Duran Duran: Rio (1982) | featured image
Duran Duran: Rio (1982)

Duran Duran’s ‘Rio’ Gets New Appreciation from Critic Annie Zaleski

In this recent installment of Bloomsbury’s 33 ⅓ series, critic Annie Zaleski brilliantly dissects one of the most iconic albums of the ‘80s: Duran Duran’s ‘Rio’.

Rio
Annie Zaleski
Bloomsbury
06 May 2021

It’s easy to dismiss Duran Duran. When they blew up in 1982 and 1983 with their second album, Rio, they were all over MTV in impeccable suits and perfectly coiffed hair. Their music was full of danceable beats streaked with fashionable keyboard riffs. They dominated teenybopper magazines. Girls screamed.

What those who failed to look beyond the superficialities didn’t realize was that Duran Duran — who went their separate ways after Live Aid 1985 — made sophisticated, meticulous, deeply felt music — and continued to do so for decades. Rio may have been their apex, but they were hardly a flash in the pan. What’s more, anyone who dives into Rio will be rewarded many times over with an album that may be an iconic statement of its times but also resonates to this day. 
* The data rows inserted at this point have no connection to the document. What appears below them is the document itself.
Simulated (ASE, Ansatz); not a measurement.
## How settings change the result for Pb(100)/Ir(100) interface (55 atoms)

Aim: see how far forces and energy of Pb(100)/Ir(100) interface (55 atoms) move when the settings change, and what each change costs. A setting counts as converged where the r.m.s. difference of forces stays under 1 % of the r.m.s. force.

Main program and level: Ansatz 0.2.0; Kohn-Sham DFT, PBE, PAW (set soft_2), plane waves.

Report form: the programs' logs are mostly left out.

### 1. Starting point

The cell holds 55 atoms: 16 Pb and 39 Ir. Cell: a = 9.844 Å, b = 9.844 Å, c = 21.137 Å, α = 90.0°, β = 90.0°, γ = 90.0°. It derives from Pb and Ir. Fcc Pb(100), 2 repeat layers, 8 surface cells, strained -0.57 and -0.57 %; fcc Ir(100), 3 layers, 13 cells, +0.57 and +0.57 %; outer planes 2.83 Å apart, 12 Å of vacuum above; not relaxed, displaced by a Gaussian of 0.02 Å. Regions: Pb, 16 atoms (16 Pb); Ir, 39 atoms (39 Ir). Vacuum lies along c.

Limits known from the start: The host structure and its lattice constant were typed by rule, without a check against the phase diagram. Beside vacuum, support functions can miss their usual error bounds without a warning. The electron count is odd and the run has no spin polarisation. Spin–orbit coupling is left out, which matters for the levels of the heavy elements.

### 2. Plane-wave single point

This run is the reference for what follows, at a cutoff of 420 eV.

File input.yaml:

As part of Bloomsbury’s 33 ⅓ series, journalist and critic Annie Zaleski dissects Rio, places it in its proper cultural context, and makes a strong case for its present-day relevance. This is an album released nearly 40 years ago but it still merits repeated listens. Zaleski follows the band from their initial formation in the late ‘70s and early ‘80s by way of a local Birmingham [England] club, the Rum Runner. Bassist John Taylor and keyboardist Nick Rhodes, both rabid fans of glam rock, were looking to form “a cross between Chic and the Sex Pistols.” Eventually, guitarist Andy Taylor, drummer Roger Taylor (none of the three Taylors are related), and vocalist Simon Le Bon were added, and the band was off and running. 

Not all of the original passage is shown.